Optimizing the Ethereum Execution Engine for Succinct Proofs with Valida

Morgan Thomas

Apr 23, 2025

Lita proposes an extension of the Valida ISA as a new Ethereum execution environment, to replace the Ethereum Virtual Machine (EVM). As a result of these efforts, executions should happen faster on Ethereum, while costing less to prove, and the implementation of Ethereum should be more straightforward to verify. As the ISA for the Ethereum execution environment, an extension of Valida would offer the same advantages as an extension of RISC-V, but also the advantage of faster, more efficient succinct proving of executions of smart contracts.

1. Context

Let “the Ethereum execution environment” mean the environment in which smart contracts execute. Currently, the Ethereum execution environment is synonymous with the Ethereum Virtual Machine (EVM). “The EVM” refers either to:

the EVM instruction set architecture (ISA), which is the binary code format that is directly executable by Ethereum, or
any software implementation of the EVM ISA.

On 20 April, 2025, Vitalik Buterin proposed that the Ethereum execution environment should be decoupled from the EVM ISA, and redesigned based on the RISC-V ISA. Buterin writes:

"This post proposes a radical idea for the future of the Ethereum execution layer, one that is equally as ambitious as the beam chain effort is for the consensus layer. It aims to greatly improve the efficiency of the Ethereum execution layer, resolving one of the primary scaling bottlenecks, and can also greatly improve the execution layer’s simplicity - in fact, it is perhaps the only way to do so.

The idea: replace the EVM with RISC-V as the virtual machine language that smart contracts are written in."‍
‍
In response to this, Lev Soukhanov wrote:

"My recommendation is, instead, constructing a proof-friendly architecture with minimal MMU allowing to run contracts as separate executables; I don’t think it should be RISC-V; rather a separate ISA - ideally, aware of limitations dictated by SNARK protocols. Even ISA resembling some subset of opcodes of EVM will likely be better (+ as we are aware, the precompiles will be with us whether we want it or not, so RISC-V doesn’t give any simplification here)."
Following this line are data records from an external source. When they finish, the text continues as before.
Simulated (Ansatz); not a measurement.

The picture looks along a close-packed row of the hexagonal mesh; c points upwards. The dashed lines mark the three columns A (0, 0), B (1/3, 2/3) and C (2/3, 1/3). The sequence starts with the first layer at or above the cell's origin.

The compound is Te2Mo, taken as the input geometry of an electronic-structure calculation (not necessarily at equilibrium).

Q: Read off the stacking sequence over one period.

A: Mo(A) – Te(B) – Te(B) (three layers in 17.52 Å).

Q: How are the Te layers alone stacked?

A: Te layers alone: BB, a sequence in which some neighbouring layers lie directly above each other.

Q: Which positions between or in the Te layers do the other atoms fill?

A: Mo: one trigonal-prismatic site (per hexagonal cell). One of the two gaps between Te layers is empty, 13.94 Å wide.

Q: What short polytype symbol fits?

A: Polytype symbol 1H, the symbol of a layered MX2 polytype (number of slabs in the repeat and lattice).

Source: Soukhanov, Lev. Comment on Buterin, Vitalk. “Long-term L1 execution layer proposal: replace the EVM with RISC-V.” Ethereum Magicians. Apr 20, 2025.

Both proposals by Buterin and Soukhanov aim to simplify the ISA of the Ethereum execution environment, in order to improve the verifiability of Ethereum, the efficiency of smart contract executions, and the efficiency of proving smart contract executions.

Soukahov departs from Buterin in Soukhanov’s denial that a RISC-V Ethereum execution environment will obviate the need for precompiles. The need for precompiles is also supported by a comment by Ben Adams on the same post by Buterin.

Soukhanov also departs from Buterin on the idea that RISC-V in particular is a good choice of ISA for the Ethereum execution environment. Instead, Soukhanov recommends that a special-purpose ISA be devised for the purpose of this project, which Soukhanov advises should be designed with consideration of SNARK proving.

‍2. Proposal

The Ethereum execution environment is in need of rearchitecture to support further scaling of Ethereum to higher transaction volumes and greater complexity of transactions. One of the major issues is that the EVM uses a 256-bit word size. This results in higher memory consumption and resulting loss of memory locality, as well as considerably more expensive arithmetic operations. All of this is an obstacle to efficient interpretation or JIT compilation of EVM code.

A further issue with the EVM architecture is that its instructions have relatively complex semantics. This results in more complex implementations which have more opportunities for error, making auditing, testing, and formal verification efforts more challenging.

For purposes of simplicity and efficient execution using JIT compilation, Valida and RISC-V core (RV32IM) are both good starting points. Both of them support efficient code generation for mainstream programming languages such as C and Rust. Valida and RV32IM are both about equally complex, and they are substantially simpler than alternatives such as WASM or EVM.

For purposes of efficiently making succinct proofs of execution, Valida is a better starting point than RISC-V. The Valida ISA was designed specifically for making succinct proofs of execution. The main difference is that RISC-V has a bank of 31 general-purpose registers, whereas Valida has no general-purpose registers and instead, most Valida opcodes directly address stack operands held in RAM.

In a CPU, a register is a memory location that is located relatively close to the control unit and arithmetic logic unit (ALU), offering relatively fast read-write latency. A register holds a relatively small amount of data: typically one word, a small number of words, or as little as one bit. A general-purpose register is typically used for holding inputs and outputs of arithmetic and logical operations.

Registers are the lowest-latency form of volatile memory, with the least storage capacity. The next lowest-latency form of volatile memory is L1 cache, followed by L2 cache, etc., and then RAM. As a rule, lower latency implies less storage capacity. The fact that information travels no faster than the speed of light within computer hardware explains this. This is known as the principle of memory locality: memory which is closer to the point of processing is faster to access.

The principle of memory locality has a very pronounced effect on the performance of code running on hardware, since memory access latency is often much higher than processing latency. In the context of SNARK proving, the principle of memory locality does not apply in the same way. There is still a general tendency that accessing smaller memories has less cost, but this is less pronounced than in the case of CPUs. SNARKs work with immutable, timeless mathematical relations, whereas hardware works with chains of cause and effect. Since information does not travel through space and time in the relations of SNARK proofs, there is no principle of memory locality for SNARKs in the physical sense having to do with the speed of information travel. In SNARK proving, there is a general tendency that updating smaller memories can be done by committing to less information, and this can make the costs of accessing smaller memories less.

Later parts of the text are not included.